PAIRED-PISTON LINEAR ENGINE
A linear internal combustion engine is disclosed having a cylinder defining an intake port proximate a first end thereof and an exhaust port proximate a second end thereof. First and second pistons insert into opposite ends of the cylinder. Each piston is coupled to an actuator/generator, such as a linear switched reluctance motor. The actuator/generators are coupled to a control unit which controls the actuator/generators and extracts energy therefrom. The control unit causes the actuators to move the pistons through a fluid handling process, such as pumping, compression, or a four cycle combustion process coupled with a recovery phase. The pistons are positioned over the intake and output ports to seal them off at proper times during the fluid handling process.
This application claims priority to U.S. Provisional Application No. 60/747,147 entitled “PAIR-PISTON LINEAR ENGINE” and filed on 12 May 2006 for Robert F. Bennion and Steven F. McDaniel which application is incorporated herein by reference.

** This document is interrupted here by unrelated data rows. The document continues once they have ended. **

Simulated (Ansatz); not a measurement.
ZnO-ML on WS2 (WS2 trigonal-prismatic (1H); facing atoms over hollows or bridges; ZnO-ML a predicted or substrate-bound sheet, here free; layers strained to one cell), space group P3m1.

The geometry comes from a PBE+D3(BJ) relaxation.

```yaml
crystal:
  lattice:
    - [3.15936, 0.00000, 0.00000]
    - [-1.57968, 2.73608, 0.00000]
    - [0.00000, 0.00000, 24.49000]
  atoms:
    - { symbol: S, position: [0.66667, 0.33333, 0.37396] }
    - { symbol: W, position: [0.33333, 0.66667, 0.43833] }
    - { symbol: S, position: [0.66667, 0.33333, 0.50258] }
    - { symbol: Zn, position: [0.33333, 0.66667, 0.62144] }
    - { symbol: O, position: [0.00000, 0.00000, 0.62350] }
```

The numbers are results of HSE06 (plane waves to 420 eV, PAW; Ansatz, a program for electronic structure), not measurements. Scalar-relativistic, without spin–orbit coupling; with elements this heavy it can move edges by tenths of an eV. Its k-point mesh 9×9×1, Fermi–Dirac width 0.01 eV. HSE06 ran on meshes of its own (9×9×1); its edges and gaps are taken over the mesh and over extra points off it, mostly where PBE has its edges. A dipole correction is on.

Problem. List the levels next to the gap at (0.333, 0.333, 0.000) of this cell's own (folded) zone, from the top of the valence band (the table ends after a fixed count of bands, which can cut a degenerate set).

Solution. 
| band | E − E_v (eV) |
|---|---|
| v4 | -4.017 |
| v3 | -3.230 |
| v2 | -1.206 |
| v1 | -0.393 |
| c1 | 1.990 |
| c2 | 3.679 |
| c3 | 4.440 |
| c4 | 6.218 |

BACKGROUND OF THE INVENTION1. Field of the Invention
This invention relates generally to internal combustion engines and more particularly to linear internal combustion engines.
2. Description of the Related Art
The vast majority of internal combustion engines currently in use are reciprocating engines in which a piston moves up and down within a cylinder. The linear motion of the piston is translated into rotary motion by a crankshaft connected to the piston by a piston rod. In a typical engine, due to the large forces involved, the coupling between the crankshaft and the piston rod and between the piston and the piston rod, is a simple journal bearing. Accordingly, significant friction is introduced when converting the reciprocating motion of the piston to rotary motion.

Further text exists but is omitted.